Could brtfs implement a feature to support multiple devices of different speed/types with a profiling algorithm for data balancing? In other words - dynamic storage tiering.

Assume a user with a combined brtfs filesystem with:

To keep things simple, assume no redundancy in each tier. The goal the user is looking for is to ensure the maximum performance and for the storage in the filesystem to be as optimized as it can be within some customizable settings (e.g: how much nvme space should be left "free" for writeback caching of new I/O).

As I was thinking brtfs-balance already does some of the filesystem optimization by balancing disk space utilization evenly across each disk. This feature is asking for more options to change how should brtfs-balance should work and how new I/O writes are handled so that 'tier 1' is always the priority.

Least used data blocks not recently accessed would be "downgraded" or moved down to a lower tier if the user hasn't accessed those data blocks and as the filesystem usage grows demanding some purging / rebalance.

TheLinuxGuy commented 1 year ago

Also from my research, it seems that Netgear may have forked brtfs already to achieve this and they implemented their own algorithm for storage tiering in their now defunct ReadyNAS OS.

See page 10 of https://www.downloads.netgear.com/files/GDC/READYNAS-100/ReadyNAS_FlexRAID_Optimization_Guide.pdf and https://unix.stackexchange.com/questions/623460/tiered-storage-with-btrfs-how-is-it-done?answertab=modifieddesc#tab-top

kdave commented 1 year ago

I was not aware of that, thanks for the links. It seems that readynas is not maitained and I can't find any git repositories assuming it's built on top of linux. Their page also does not mention 'btrfs' anywhere. The storage tiers are a feature people ask for so no surprise that somebody implemented that outside of linux but merging that back would be desirable. I haven't seen the code so it's hard to tell in what way it was implemented and if it would be acceptable, vendors often don't have to deal with backward compatibility or long term support so it's "cheaper" to do their private extensions instead.

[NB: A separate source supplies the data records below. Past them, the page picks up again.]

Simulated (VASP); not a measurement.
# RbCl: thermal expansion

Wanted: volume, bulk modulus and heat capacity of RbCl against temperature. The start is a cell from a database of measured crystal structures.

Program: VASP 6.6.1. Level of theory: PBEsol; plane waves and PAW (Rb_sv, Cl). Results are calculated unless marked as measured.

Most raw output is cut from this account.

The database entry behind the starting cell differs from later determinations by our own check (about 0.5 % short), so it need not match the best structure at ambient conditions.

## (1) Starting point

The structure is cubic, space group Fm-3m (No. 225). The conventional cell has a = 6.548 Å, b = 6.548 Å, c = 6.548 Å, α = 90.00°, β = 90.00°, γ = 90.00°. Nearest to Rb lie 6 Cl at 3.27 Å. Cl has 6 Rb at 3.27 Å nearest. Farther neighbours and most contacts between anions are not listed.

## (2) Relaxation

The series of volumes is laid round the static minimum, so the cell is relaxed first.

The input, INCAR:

Forza-tng commented 1 year ago

There is the patch set for metdata-on-ssd somewhere. This, I think would be a good middle-ground if they were accepted into mainline kernel. https://patchwork.kernel.org/project/linux-btrfs/patch/20200405082636.18016-2-kreijack@libero.it/

Duncaen commented 1 year ago

https://www.downloads.netgear.com/files/GPL/ReadyNASOS_V6.10.8_WW_src.zip

The paths I looked at are:

btrfs-tools-4.16/debian/patches/0010-Add-btrfs-balance-sweep-subcommand-for-dat-tiering.patch
linux-4.4.218-x86_64/fs/btrfs

I haven't looked at the full diff since the kernel is pretty old and much has changed, but basically it looks like it adds another sort function to sort the devices in __btrfs_alloc_chunk2 (btrfs_create_chunk now) sorting the device by a class attribute. And then an ioctl for a "sweep" filter for balance.

studyfranco commented 11 months ago

This would be a fantastic addition to Btrfs. I'd like to emphasize the importance of being able to specify sub-volume affinity. Imagine having sub-volumes for /, /var/log, and /home. Here's the concept:

In this system, data from / is given the highest priority for storage space on tier 1, with a lower priority for /var/log and /home on the same tier. Similarly, data from /var/log is given the highest priority for storage space on tier 3, with a lower priority for /var/log and /home on the same tier.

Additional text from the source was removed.